What are the challenges faced in Product-Market-Channel fit?
Identifying Product-Market-Channel Fit (PMCF) problems
In the previous Skilleton, we covered channel-Ideal Customer Profile (ICP) alignment, engagement rates on the channel, conversion rates, and, ultimately, channel-level profitability as measures of PMCF.
Isolating problem dimension:
If it is clear that product-market fit is not in question (high customer satisfaction scores & high product engagement and retention), and it is the product-market-channel fit that is yet to established (i.e. lack of channel profitability), the next step is to isolate the correct dimension of the problem.
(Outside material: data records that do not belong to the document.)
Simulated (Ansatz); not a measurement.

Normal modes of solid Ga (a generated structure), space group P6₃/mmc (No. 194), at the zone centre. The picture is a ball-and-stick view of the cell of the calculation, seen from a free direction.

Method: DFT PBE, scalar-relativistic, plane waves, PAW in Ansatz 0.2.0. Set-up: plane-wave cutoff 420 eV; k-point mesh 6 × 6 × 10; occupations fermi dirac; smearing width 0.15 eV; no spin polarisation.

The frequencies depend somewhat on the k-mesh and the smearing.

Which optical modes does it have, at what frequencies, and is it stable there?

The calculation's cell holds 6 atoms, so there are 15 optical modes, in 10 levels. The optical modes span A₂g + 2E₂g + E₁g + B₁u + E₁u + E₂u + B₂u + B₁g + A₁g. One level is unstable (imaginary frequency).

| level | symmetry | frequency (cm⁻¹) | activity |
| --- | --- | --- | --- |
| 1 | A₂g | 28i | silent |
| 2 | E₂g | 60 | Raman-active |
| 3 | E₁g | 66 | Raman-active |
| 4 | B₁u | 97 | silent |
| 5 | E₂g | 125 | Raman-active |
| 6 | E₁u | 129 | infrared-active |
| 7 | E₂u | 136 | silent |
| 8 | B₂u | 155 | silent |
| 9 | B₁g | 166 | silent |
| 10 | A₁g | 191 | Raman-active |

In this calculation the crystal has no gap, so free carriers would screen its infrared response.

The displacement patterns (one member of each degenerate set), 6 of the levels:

The 3 major dimensions here are channel-ICP alignment, communication alignment, and channel economics, in that order.
Channel-ICP alignment:
First, we will test channel-ICP alignment. We will measure what % of prospective customers coming from a channel belong to the ICP. This can be done through sampling & surveys if profile data is not known for all prospective customers.
Communication alignment:
If channel-ICP alignment is not the cause, we will then move to communication alignment. This can be checked qualitatively to see if the visual communication, the copy, and most importantly, the USP of the product/service being communicated on the channel, is in line with the stated needs of the ICP.
Quantitatively, this can be measured through the engagement rates on the specific channel. For example, for a content marketing channel, such as YouTube, it would be the video completion rate. For a paid market channel, it would be the click-through rate.
Channel Economics:
If we have checked the first two dimensions, we then check if the channel economics might not be working due to either high cost of impressions (CPM) or low conversion rates (ECR or CVR), or low Average Order Value (AOV).
For example, a channel might be bringing a high % of ICP, and the messaging might be on point, as evidenced by high engagement rates on the channel, but still channel economics might not be working due to:
- high CPM (e.g. Instagram Ads), or
- low CVR inherent to the category (e.g. some categories are best bought offline, so online CVR will be low), or
- low AOV (e.g. personal care, fast fashion), etc.
Common solutions:
Following the same sequence as before, if the issue is with % of ICP in prospective customers coming through the channel, a common solution would be to change the audience targeting.
If audience targeting is not available for the channel, change in communication itself can act as an ICP targeting mechanism.
Communication is also the right lever to solve PMCF problem if the problem is not with channel-ICP fit, but with low engagement rates.
Beyond these two solutions, PMCF will depend on the channel economics. In which, there might be variables that are in your control (e.g. Average Selling Price) and some that are out of your control e.g. channel's cost of impression, category-specific conversion rates, category-specific retention rates. In such cases, you might have to move on to experimenting with a different channel.